Mortgage rates varied widely over the last seven days, but an important rate inched upward. Average 15-year fixed mortgage rates were static, while average 30-year fixed mortgage rates are a little higher. We also saw a slight contraction in the average rate of 5/1 adjustable-rate mortgages.
Mortgage rates increased dramatically in 2022, as the Federal Reserve hiked interest rates repeatedly throughout the year. Interest rates are dynamic and unpredictable — at least on a daily or weekly basis — and they respond to a wide variety of economic factors. But the Fed’s actions, designed to mitigate the high rate of inflation, had an unmistakable impact on mortgage rates.
The outlook for 2023 remains uncertain. Though higher rates are likely to here to stay, the biggest increases may be behind us. That noted, trying to time the market is tricky. If inflation persists, more interest rate hikes could follow. As such, you may have better luck locking in a lower mortgage interest rate now instead of waiting; after all, you can always refinance later on. No matter when you decide to shop for a home, it’s always a good idea to seek out multiple lenders to compare rates and fees to find the best mortgage for your specific situation.

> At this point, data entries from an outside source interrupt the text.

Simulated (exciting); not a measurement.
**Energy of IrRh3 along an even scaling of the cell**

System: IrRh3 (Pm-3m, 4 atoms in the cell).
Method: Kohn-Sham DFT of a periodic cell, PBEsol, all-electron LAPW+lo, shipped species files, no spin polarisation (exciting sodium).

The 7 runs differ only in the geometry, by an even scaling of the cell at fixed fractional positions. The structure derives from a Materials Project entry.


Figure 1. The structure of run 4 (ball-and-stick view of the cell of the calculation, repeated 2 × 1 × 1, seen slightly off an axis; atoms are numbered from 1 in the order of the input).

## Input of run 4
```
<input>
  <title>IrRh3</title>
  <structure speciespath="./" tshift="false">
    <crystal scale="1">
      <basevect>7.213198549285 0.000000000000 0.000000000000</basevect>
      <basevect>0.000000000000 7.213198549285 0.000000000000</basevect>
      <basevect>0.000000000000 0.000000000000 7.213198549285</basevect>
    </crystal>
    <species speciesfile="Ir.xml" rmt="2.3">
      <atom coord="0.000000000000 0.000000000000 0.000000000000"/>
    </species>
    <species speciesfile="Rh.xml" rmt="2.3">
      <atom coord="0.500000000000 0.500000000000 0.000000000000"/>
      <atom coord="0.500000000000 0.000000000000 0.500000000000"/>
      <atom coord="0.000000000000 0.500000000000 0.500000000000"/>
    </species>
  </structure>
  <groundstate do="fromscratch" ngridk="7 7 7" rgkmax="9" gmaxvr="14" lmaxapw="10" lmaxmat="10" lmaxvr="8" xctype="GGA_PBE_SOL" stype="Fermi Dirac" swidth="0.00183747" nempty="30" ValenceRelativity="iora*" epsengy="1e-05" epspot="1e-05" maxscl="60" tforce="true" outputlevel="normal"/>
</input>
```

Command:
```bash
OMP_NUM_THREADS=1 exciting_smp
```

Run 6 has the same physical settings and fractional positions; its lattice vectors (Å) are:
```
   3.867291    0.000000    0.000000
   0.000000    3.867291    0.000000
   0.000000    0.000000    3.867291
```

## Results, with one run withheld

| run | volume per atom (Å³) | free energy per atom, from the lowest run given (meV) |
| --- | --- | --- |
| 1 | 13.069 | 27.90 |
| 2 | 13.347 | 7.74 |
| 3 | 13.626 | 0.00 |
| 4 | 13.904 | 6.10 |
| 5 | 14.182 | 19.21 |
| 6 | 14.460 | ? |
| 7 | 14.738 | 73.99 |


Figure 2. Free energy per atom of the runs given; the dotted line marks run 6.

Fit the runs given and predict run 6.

30-year fixed-rate mortgages
The 30-year fixed-mortgage rate average is 6.47%, which is a growth of 6 basis points from one week ago. (A basis point is equivalent to 0.01%.) The most frequently used loan term is a 30-year fixed mortgage. A 30-year fixed mortgage will typically have a greater interest rate than a 15-year fixed rate mortgage — but also a lower monthly payment. You won’t be able to pay off your house as quickly and you’ll pay more interest over time, but a 30-year fixed mortgage is a good option if you’re looking to minimize your monthly payment.
15-year fixed-rate mortgages
The average rate for a 15-year, fixed mortgage is 5.73%, which is the same rate from seven days ago. You’ll definitely have a higher monthly payment with a 15-year fixed mortgage compared to a 30-year fixed mortgage, even if the interest rate and loan amount are the same. But a 15-year loan will usually be the better deal, if you’re able to afford the monthly payments. You’ll most likely get a lower interest rate, and you’ll pay less interest in total because you’re paying off your mortgage much quicker.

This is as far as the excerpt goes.